A new Mac malware, dubbed OSX/KitM.A, is rumored to infiltrate a Mac computer through a phishing attack email. The payload of the email contains a backdoor app called 'macs.app', which is known to load automatically at log-in where it starts to take screenshots and sends it to the MacApp folder in the home directory of the user.

So far, there are two command and control servers related to the malware located at docsforum.info and securitytable.org. Currently one of the control servers seems not to work while the other, securitytable.org, returns a simple message reading 'public access forbidden'.

The more surprising aspects found out of this new Mac malware so far as to be that it is exclusive in the manner that it is signed with what appears to be a legitimate Apple Developer ID and Rajender Kumar's name. The name rings a bell of a late Bollywood starlet but may not have any real connotation to this specific log-in-stealing Mac malware threat. It is possible, as mentioned by the researchers investigating this new Mac malware, that the threat uses a proper Apple Developers ID, to simply bypass Apple's Gatekeeper security software.

The OSX/KitM.A Mac malware is clearly a targeted distribution type that may be a new patter utilized by cybercrooks in the near future for attacking Mac systems.

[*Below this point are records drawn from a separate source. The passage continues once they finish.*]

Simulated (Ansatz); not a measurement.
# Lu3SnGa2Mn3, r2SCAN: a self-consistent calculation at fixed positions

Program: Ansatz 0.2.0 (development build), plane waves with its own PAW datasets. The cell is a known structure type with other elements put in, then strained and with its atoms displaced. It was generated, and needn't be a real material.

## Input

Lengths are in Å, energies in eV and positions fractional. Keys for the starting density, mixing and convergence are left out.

Management of this particular malware will include examining log-in items on a Mac and getting rid of the macs.app program. Until a better solution is discovered for alleviating the potential problems of OSX/KitM.A malware, unlucky Mac users may want to consider taking the step of removing the macs.app program. The macs.app program may be located in either the Applications folder, Downloads folder or in the drive's root directory.